Hi, Hi, Miss American Pie
Friday, July 7, 2006; Page C03
MISS AMERICAN PIE
A Diary of Love, Secrets, and Growing Up in the 1970s
By Margaret Sartor
Bloomsbury. 272 pp. $19.95
I've just finished reading the most amazing book. As I read it, I ranted and raved to my friends: "This thing is so amazing! I don't want it ever to stop!" Of course, I know I'll read it again but never in the same way. I'm in love with the characters, particularly the girl who writes the diary here, Margaret Sartor, a tough little tomboy of 12 who grows, over six years, into a thoughtful high school graduate on her way to the university and a much larger life. I love this little half-mad savage who lives with her decent, hardworking family right by a levee in a small Louisiana city in the early '70s and who sums up her days in sentences such as: "Sometimes I just want to take all the boys in my school and fry them in deep fat." Or, "Tried to smoke one of Daddy's El Trelles cigars but after two puffs I was ready to El Puke."
Margaret Sartor isn't trying to create a comic heroine; she is a comic heroine, real as snakes. All this is taken from her own diaries, written some 30 years ago when she was a scrabbly kid who opined, "I like Cliff but Pam told me he only likes whores," or "Mama and I got in a big fight. Kitten ran all over everywhere," or this, five years later: "I overheard my mother say to Aunt Lou that if she had had dogs before she'd had children, she might never have had children."
By then, we know the family well. There's the author's free-spirited, stoic mother, Bobbie Sue, who lives with her husband, Dr. Tom Sartor, in a nice house close to the levee on the banks of the Ouachita River in Montgomery, La. There are Margaret's two older sisters, Mary and Stella, and her younger brother, Bill. We know that when their fifth child, little Sara, appeared unexpectedly on the scene, the Sartors welcomed the new circumstances with aplomb and steady affection. And we know about Margaret, sizing up her place in the family hierarchy, determined not to be the runt of the litter in any way, trying to keep a precarious purchase on everything.

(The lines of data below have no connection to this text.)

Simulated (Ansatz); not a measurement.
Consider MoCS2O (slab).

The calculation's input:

Sartor explains how "Miss American Pie" came into being in the introduction. A photographer and documentarian, she had recently completed a series of pictures depicting friends and family from her youth and was looking to caption them. She was back in her home town, staying at her parents' house, and happened to remember her childhood diaries. She went up into the attic, rummaged around and found them. She was in her forties at that time; her son was the same age she had been when she'd begun them.
The past revealed itself to her with Proustian intensity -- not just her own life but the lives of those around her: "In a town like Montgomery, children form bonds early and usually according to age, neighborhood, and how your family spends its free time," Sartor writes. "When I was growing up, loyalties shifted subtly from year to year, or sometimes week to week, but we were the same friends at eighteen that we were at age seven." She knows as well that most Americans form their primary myths of desire in high school, which is why so many of us marry aging (but still beautiful, in our eyes!) classmates after our 20th, 30th, 40th reunions.
After her introductory comments and before the actual diaries begin, the author lists the people who were important in her life three decades earlier. Amid a raft of young guys, there are Mitch, competitive and charming, and Jackson, whom every girl is in love with, but he puts Christ first. And there's her next-door neighbor Tommy, her best friend since they were toddlers. And she has her girlfriends: Pam, who excels in one-upmanship; Angela, her beloved cousin, who will major in home economics and marry a minister; and Betsy, a hyper-religious, chipper little honey who signs one of Margaret's valentines, "I'll see ya at the Rapture!"
The South, at the beginning of the '70s, was seeing a great resurgence of Protestant evangelism, but instead of telling us about it, Sartor stands back and lets us experience the surging and exhilarating emotion of it all: the fervent prayer meetings in living rooms, the weeping and embracing teenagers, the earnest adolescent strivings to apprehend the Divine. What a world she lived in then! Church and then water-skiing on the river and then staying up all night and making out with darling guys who tried to seduce and convert her at the same time. There were proms (her grandmother sewed her dresses) and cheerleading and marching and horseback riding and going out on dates and fighting and breaking up and driving out for breakfast at 6 in the morning.
The grown-ups are seen peripherally here: her staunch parents, the teachers who copped feels off their prettiest students, the youth minister who did the same. And the kids her own age are mysteries to her: the girls who may or may not be pregnant and the guy who may be gay. All the adults in this small world know about it, but his classmates are oblivious, until he lets it be known -- and then comes in for a hard dose of God's wrath.